- Culture
- 22 Jan 20
Stuart Clark applauds their everything including the kitchen-sink approach, and references to Gazza's '96 wonder goal
While there was a time when the ‘Oasis tribute act’ taunts were probably warranted, the past couple of years have seen the Courteeners develop into a potent force capable of filling 50,000-capacity English stadiums in their own right.
Taking their time with the follow-up to 2016’s Mapping The Rendezvous, their sixth album kicks off in the most literal sense with ‘Heart Attack’, a scuzzy electro glam stomper that owes as much to Trent Reznor (no, really!) as it does either of the Gallaghers.
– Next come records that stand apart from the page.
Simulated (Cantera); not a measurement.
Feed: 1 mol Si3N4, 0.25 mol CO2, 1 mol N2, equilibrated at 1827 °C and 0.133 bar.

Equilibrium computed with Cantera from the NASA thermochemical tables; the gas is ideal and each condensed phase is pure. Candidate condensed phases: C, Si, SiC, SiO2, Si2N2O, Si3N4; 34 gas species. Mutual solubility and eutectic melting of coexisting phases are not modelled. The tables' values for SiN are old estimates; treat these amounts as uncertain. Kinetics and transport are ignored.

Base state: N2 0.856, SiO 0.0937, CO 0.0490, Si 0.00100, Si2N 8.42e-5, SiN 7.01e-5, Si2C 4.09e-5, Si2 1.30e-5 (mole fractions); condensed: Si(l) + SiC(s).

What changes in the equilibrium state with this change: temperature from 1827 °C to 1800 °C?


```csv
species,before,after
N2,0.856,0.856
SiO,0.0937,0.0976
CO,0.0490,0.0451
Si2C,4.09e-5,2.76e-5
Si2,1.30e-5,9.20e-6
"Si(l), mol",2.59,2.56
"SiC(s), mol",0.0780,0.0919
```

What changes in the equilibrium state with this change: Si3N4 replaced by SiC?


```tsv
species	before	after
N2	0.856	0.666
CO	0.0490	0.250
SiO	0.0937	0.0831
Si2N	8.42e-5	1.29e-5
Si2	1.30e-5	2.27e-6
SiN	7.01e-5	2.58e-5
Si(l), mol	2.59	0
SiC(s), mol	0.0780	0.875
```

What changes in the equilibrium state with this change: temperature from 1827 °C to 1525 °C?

The everything including the kitchen-sink trick is repeated on ‘Previous Parties’ and ‘The Joy Of Missing Out’, which is propelled by a bassline of Joy Division-esque proportions. There's definitely something in those Mancunian waters...
‘Heavy Jacket’ starts with some Chas ‘n’ Dave-y piano and strings and ends in a squall of distorted guitars, while 1970’s funkiness abounds on the More. Again. Forever. title-track, a curious John Cooper Clarke/Chic hybrid that finds Liam Frey railing against the “smug twats” out there. This is a man you do like when he's angry.
‘Better Man’ finds them in more conventional jangly guitar ‘n’ mandolin mode, with an emotive “I’m trying to be a better man/ Whatever that is” refrain, which come the summer 40,000 people will be bellowing back at them.
The strings return on ‘Hanging Off Your Cloud’, a big phones in the air ballad that grows and grows – and then grows some more. If you’ve had your heart shattered into a trillion tiny pieces as Fray appears to have had, you might as well get a decent tune out of it.
While a master of the terrace chorus, the singer gives vent to his more sensitive side again on ‘One Day At A Time’, another song hand-tooled for large open air spaces.
More. Again. Forever. ends with the appropriately defiant 'Take It On The Chin'; the "I'd rather be in the dentist's chair with Sir Paul Gascoigne in the summer of '96" part of which alludes to the greatest goal Eng-er-land have ever put in the Scottish net.
More sonically adventurous than the Courteeners have ever been before, More. Again. Forever. is the sound of band enjoying their conquering heroes status while still endeavouring to make their most audacious record yet.